A generous donation demonstrates close ties across the Commonwealth

Published on LEUT Sarah West (author and photographer)

Location(s): Navy Headquarters, Canberra

Mrs Lydia Fawls presents Chief of Navy, Vice Admiral Tim Barrett, AO, CSC, RAN,  with the painting 'HMS Caledon' by Australian Artist Arthur James Wetherall Burgess. (photo: LEUT Sarah West)
Mrs Lydia Fawls presents Chief of Navy, Vice Admiral Tim Barrett, AO, CSC, RAN, with the painting 'HMS Caledon' by Australian Artist Arthur James Wetherall Burgess.

For the second time, Tim Coghlan has made a very generous donation to the Royal Australian Navy from the other side of the world.
 
On this occasion, Mr Coghlan, who lives in the United Kingdom, donated a significant piece of artwork to the Navy collection.
 
This time, the donation is a painting entitled ‘HMS Caledon’ by the late Australian Artist Arthur James Wetherall Burgess, which Mr Coghlan gifted to the Royal Australian Navy in memory of his late Father, Austin Coghlan.
 
Lieutenant Austin Coghlan had served in the Royal Australian Navy Volunteer Reserve (RANVR) during the Second World War and was a collector of naval art, having owned the painting before passing it down to his son. 
 
Mr Coghlan’s Sister, Lydia Fawls, kindly presented the painting to Chief of Navy, Vice Admiral Tim Barrett, while holidaying in Australia recently.
 
“My father was so proud to have served in the Reserve,” Mr Coghlan said in a letter.

“He even wore the uniform for his engagement dinner in Cuba, on his wedding day in New York, and for the christening of my older brother, in London, shortly after the war.
 
“I am delighted that the Royal Australian Navy has accepted the painting, which I am proud and honoured to donate in my father’s memory.”

The painting 'HMS Caledon' by Australian Artist Arthur James Wetherall Burgess.

The painting 'HMS Caledon' by Australian Artist Arthur James Wetherall Burgess.

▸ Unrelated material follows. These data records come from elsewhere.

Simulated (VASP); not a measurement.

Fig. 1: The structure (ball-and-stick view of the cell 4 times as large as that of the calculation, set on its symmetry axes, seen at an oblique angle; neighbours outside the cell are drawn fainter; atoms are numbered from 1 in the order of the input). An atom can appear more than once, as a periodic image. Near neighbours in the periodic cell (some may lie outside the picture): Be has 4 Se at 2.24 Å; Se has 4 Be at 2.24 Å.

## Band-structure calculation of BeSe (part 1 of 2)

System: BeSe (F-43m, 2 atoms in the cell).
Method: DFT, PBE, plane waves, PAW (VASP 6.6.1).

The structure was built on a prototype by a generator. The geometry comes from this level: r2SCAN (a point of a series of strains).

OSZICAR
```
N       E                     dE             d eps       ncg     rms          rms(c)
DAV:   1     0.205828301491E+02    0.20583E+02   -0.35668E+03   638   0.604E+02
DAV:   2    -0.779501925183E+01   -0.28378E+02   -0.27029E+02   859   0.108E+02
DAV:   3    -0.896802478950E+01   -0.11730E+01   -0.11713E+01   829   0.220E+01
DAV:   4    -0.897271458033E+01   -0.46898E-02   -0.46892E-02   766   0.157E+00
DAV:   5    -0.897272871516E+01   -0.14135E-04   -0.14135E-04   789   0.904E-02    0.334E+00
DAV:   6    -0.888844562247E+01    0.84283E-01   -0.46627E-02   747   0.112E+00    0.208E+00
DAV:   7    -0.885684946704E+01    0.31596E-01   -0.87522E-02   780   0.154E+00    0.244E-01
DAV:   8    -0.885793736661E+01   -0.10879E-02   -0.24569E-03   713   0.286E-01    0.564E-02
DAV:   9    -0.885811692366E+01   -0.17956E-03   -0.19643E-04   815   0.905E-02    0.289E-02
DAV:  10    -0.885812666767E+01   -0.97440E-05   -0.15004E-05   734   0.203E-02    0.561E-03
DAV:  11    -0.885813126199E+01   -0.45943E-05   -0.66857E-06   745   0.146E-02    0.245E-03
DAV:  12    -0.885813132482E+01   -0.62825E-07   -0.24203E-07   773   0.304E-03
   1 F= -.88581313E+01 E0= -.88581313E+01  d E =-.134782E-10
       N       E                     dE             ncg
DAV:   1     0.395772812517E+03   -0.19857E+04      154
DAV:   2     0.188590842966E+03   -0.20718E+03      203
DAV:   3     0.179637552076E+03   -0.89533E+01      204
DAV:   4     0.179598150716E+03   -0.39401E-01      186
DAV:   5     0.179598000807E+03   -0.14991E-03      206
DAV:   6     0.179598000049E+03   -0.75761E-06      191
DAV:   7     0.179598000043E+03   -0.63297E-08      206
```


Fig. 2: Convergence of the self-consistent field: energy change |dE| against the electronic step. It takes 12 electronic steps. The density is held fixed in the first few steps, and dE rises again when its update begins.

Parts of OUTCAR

Vice Admiral Barrett thanked Mr Coghlan and Ms Fawls for their kindness and for their father’s service.
 
“Your father, Lieutenant Austin Coghlan, came to us as part of the RANVR Yachtsman Scheme,” Vice Admiral Barrett said.
 
“These were the young men who answered the call when Navy asked young men who were keen on sailing to join and help with the war effort.
 
"Austin Coghlan was a man who loved sailing on Sydney Harbour and decided to use his mariner skills to assist with the allied campaign, first training at HMAS Rushcutter before being sent to the United Kingdom and fighting in the Battle of the Atlantic.
 
“We also have a high regard for the works of Arthur Burgess, who was Australia’s official naval artist in 1918, so we are very grateful to be given this painting.”
 
The subject of the painting donated this week, HMS Caledon, was a C-class light cruiser built for the Royal Navy during the First World War. She survived both wars, and was eventually scrapped in 1948.